Optimal way of reading a complete file to a string using fstream?

Optimal way of reading a complete file to a string using fstream? - c++

Many other posts, like " Read whole ASCII file into C++ std::string " explain what some of the options are but do not describe pro and cons of various methods in any depth. I want to know why one method is preferable over another?
All of these use std::fstream to read the file into a std::string. I am unsure what the costs and benefits of each method. Lets assume this is for the common case where the read files are known to be of some smallish size memory can easily accommodate, clearly reading a multi-terrabyte file into an memory is a bad idea no matter how you do it.
The most common way after a few googles searches to read a whole file into an std::string involves using std::getline and appending a newline character to it after each line. This seems needless to me, but is there some performance or compatibility reason that this is ideal?
std::string Results;
std::ifstream ResultReader("file.txt");
while(ResultReader)
{
std::getline(ResultReader, Results);
Results.push_back('\n');
}
Another way I pieced together is to change the getline delimiter so it is something not in the file. The EOF char is seems unlikely to be in the middle of the file so that seems a likely candidate. This includes a cast so there is at least one reason not to do it, but this does read a file at once with no string concatenation. Presumably there is still some cost for the delimiter checks. Are there any other good reasons not to do this?
std::string Results;
std::ifstream ResultReader("file.txt");
std::getline(ResultReader, Results, (char)std::char_traits<char>::eof());
The cast means that on systems that define std::char_traits::eof() as something other than -1 might have problems. Is this a practical reason to not choose this over other methods that use std::getline and string::push_pack('\n').
How does these compare to other ways of reading the file at once like in this question: Read whole ASCII file into C++ std::string
std::ifstream ResultReader("file.txt");
std::string Results((std::istreambuf_iterator<char>(ResultReader)),
std::istreambuf_iterator<char>());
It would seem this would be best. It offloads almost all the work onto the standard library which ought to be heavily optimized for the given platform. I see no reason for checks other than stream validity and the end of the file. Is this ideal or are there problems with this that are unseen.
Does the standard or do details of some implementation provide reasons to prefer some method over another? Have I missed some method that might prove ideal in a wide variety of circumstances?
What is a simplest, most idiomatic, best performing and standard compliant way of reading a whole file into an std::string?
EDIT - 2
This question has prompted me to write a small suite of benchmarks. They are MIT license and available on github at: https://github.com/Sqeaky/CppFileToStringExperiments
Fastest - TellSeekRead and CTellSeekRead- These have the system provide an easy to get the size and reads the file in one go.
Faster - Getline Appending and Eof - The checking of chars does not seem to impose any cost.
Fast - RdbufMove and Rdbuf - The std::move seems to make no difference in release.
Slow - Iterator, BackInsertIterator and AssignIterator - Something is wrong with iterators and input streams. The work great in memory, but not here. That said some of these are faster than others.
I have added every method suggested so far, including those in links. I would appreciate if someone could run this on windows and with other compilers. I currently do not have access to a machine with NTFS and it has been noted that this and compiler details could be important.
As for measuring simplicity and idiomatic-ness how do we measure these objectively? Simplicity seems doable, perhaps use something line LOCs and Cyclomatic complexity, but how idiomatic something is seems purely subjective.

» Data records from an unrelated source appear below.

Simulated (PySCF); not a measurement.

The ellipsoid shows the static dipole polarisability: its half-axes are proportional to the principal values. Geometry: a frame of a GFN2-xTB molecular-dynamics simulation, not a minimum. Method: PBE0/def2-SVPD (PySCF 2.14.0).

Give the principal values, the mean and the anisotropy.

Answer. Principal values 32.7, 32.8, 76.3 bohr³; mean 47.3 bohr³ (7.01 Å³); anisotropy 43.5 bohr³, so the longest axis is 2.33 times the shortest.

What is a simplest, most idiomatic, best performing and standard
compliant way of reading a whole file into an std::string?
those are pertty much contradicting requests, one most likely to lessen the other. simpler code won't be the fastest, or more idiomatic.
after exploring this area for a while I've come to some conclusions:
1) the most performance penalty causing is the IO action itself - the less IO actions taken - the fastest the code
2) memory allocations also quite expensive, but not as expensive as the IO
3) reading as binary is faster than reading as text
4) using the OS API will probably be faster than C++ streams
5) std::ios_base::sync_with_stdio doesn't really effect the performence, it's an urban legend.
using std::getline is probably not the best choice if performence is needed because of these reasons: it will make N IO actions and N allocations for N lines.
A compromise which is fast, standard and elegant is to get the file size, allocate all the memory in one time, then reading the file in one time:
std::ifstream fileReader(<your path here>,std::ios::binary|std::ios::ate);
if (fileReader){
auto fileSize = fileReader.tellg();
fileReader.seekg(std::ios::beg);
std::string content(fileSize,0);
fileReader.read(&content[0],fileSize);
}
move the content around to prevent un-needed copies.

This website has a good comparison on several different methods for doing that. The one I currently use is:
std::string read_sequence() {
std::ifstream f("sequence.fasta");
std::ostringstream ss;
ss << f.rdbuf();
return ss.str();
}
If your text files are separated by newlines, this will keep them. If you want to remove that, for instance (which is my case most of the times), you can just add a call to something such as
auto s = ss.str();
s.erase(std::remove_if(s.begin(), s.end(),
[](char c) { return c == '\n'; }), s.end());

There are two big difficulties with your question. First, the Standard doesn't mandate any particular implementation (yes, nearly everybody started with the same implementation; but they've been modifying it over time, and the optimal I/O code for NTFS, say, will be different than the optimal I/O code for ext4), so it is possible (although somewhat unlikely) for a particular approach to be fastest on one platform, but not another. Second, there's a little difficulty in defining "optimal"; I assume you mean "fastest," but that's not necessarily the case.
There are approaches that are idiomatic, and perfectly fine C++, but unlikely to give wonderful performance. If your goal is to end up with a single std::string, using std::getline(std::ostream&, std::string&) very likely to be slower than necessary. The std::getline() call has to look for the '\n', and you'll occasionally reallocate and copy the destination std::string. Even so, it's ridiculously simple, and easy to understand. That could be optimal from a maintenance perspective, assuming you don't need the absolute fastest performance possible. This will also be a good approach if you don't need the whole file in one giant std::string at one time. You'll be very frugal with memory.
An approach that is likely more efficient is to manipulate the read buffer:
std::string read_the_whole_file(std::ostream& ostr)
{
std::ostringstream sstr;
sstr << ostr.rdbuf();
return sstr.str();
}
Personally, I'm just as likely to use std::fopen() and std::fread() (and std::unique_ptr<FILE>) because, on Windows at least, you'll get a better error message when std::fopen() fails than when constructing a file stream object fails. I consider the better error message an important factor when deciding which approach is optimal.

Related

A better replacement for istrstream?

istrstream was perfect for my needs - basically, take a fixed char buffer, and give me a simple way to extract lines getline() and test for eof()
I'm switching our projects to C++ 17 compliance - which has deprecated istrsteam - apparently because there are too many C++ programmers who cannot fathom fixed buffer memory management (are you serious?!)
At any rate, the istringstream provides the same use semantics, but it imposes the need to now copy the entire fixed character buffer at construction time.
This is an anti-pattern.
What I am looking for is either a way to use a string_view in place of a string for the istringstream, or alternately a better replacement for stringstream which itself handles externally managed fixed buffer (it need only point into it, it never need worry about managing that resource, just as strstream did).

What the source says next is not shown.